Pakistan, India trade fire in Kashmir, killing two

The Pakistani military said that Indian forces violated the cease-fire agreement between the two countries with an unprovoked barrage of artillery.

The Pakistani military said that Indian forces violated the cease-fire agreement between the two countries with an unprovoked barrage of artillery.


Pakistani and Indian border guards traded artillery fire along the disputed border region of Kashmir, killing two people and wounding eight, officials said Saturday.

Both Pakistan and India blamed each other for starting the fire that began Friday night. This latest violence comes after Islamabad accused Indian forces of killing two of its soldiers Wednesday in a crossfire that also killed an Indian soldier.

In a statement Saturday, the Pakistani military said that Indian forces violated the cease-fire agreement between the two countries with an unprovoked barrage of artillery Friday night near the city of Sialkot, killing a 13-year-old girl and wounding another child. It said Pakistani soldiers returned fire.

In India, police officer Rajesh Kumar said Pakistani shelling in the Kathua sector killed a woman and wounded seven villagers.

D. Parekh, a Border Security Force officer, said the firing continued Saturday in at least half a dozen places.

“One place goes quiet, the firing starts at another place,” Parekh said. Indian officials blamed Pakistan for beginning the fire without provocation.
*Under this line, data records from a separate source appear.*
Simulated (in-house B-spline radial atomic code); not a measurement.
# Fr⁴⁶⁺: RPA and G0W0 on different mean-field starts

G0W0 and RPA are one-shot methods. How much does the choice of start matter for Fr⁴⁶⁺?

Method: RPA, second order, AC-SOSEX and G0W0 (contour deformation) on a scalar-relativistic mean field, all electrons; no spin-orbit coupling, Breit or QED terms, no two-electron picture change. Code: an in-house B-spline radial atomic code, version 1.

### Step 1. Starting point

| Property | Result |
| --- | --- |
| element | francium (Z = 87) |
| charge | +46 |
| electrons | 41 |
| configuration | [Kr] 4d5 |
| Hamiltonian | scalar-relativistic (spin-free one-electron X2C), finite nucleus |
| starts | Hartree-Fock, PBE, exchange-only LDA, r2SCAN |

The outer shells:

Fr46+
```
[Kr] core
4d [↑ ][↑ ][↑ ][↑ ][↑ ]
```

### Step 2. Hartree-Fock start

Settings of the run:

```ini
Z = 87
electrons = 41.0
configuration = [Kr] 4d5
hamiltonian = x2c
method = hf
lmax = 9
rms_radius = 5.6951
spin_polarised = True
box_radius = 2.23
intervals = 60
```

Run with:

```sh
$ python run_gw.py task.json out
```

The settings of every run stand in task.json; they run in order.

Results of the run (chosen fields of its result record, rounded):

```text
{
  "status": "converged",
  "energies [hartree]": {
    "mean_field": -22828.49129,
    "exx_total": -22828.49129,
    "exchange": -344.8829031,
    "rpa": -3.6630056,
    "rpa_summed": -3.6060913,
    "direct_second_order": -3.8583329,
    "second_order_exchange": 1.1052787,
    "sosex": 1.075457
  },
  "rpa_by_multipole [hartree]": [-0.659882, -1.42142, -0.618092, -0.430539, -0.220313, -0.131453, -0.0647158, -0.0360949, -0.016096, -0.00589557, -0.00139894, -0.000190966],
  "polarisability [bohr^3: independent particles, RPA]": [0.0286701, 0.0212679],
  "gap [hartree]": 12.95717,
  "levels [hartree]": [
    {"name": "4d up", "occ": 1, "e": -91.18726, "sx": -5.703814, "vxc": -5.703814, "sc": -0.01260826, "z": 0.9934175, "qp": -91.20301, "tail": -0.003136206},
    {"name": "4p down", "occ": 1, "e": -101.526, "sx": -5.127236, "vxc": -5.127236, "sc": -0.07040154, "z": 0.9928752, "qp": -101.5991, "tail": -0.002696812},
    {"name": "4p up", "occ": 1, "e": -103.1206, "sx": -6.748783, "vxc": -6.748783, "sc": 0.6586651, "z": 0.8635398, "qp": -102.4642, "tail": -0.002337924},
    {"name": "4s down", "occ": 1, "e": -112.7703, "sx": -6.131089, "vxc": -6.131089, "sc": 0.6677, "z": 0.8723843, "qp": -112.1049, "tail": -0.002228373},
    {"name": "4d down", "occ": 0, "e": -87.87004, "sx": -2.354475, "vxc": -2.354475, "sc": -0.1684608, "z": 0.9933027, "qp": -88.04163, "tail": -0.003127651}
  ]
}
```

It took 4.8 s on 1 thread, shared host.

On Friday, Sartaj Aziz, a security and foreign affairs adviser to Pakistan’s prime minister, wrote a letter to India to protest the killing of the two Pakistani soldiers Wednesday and called for “an immediate investigation into the incident and bringing the perpetrators to account,” according to a Foreign Ministry statement. Pakistan says the two slain soldiers had been invited for a meeting with their Indian counterparts.

Kashmir is claimed by both India and Pakistan. The two countries have fought two wars over the Himalayan region since they won independence from Britain in 1947.

While minor skirmishes between Indian and Pakistani troops are common along the 200-kilometer border, the worst violation of the cease-fire accord took place in October over the Muslim holiday of Eid al-Adha and killed nine civilians in Pakistan and nine in India.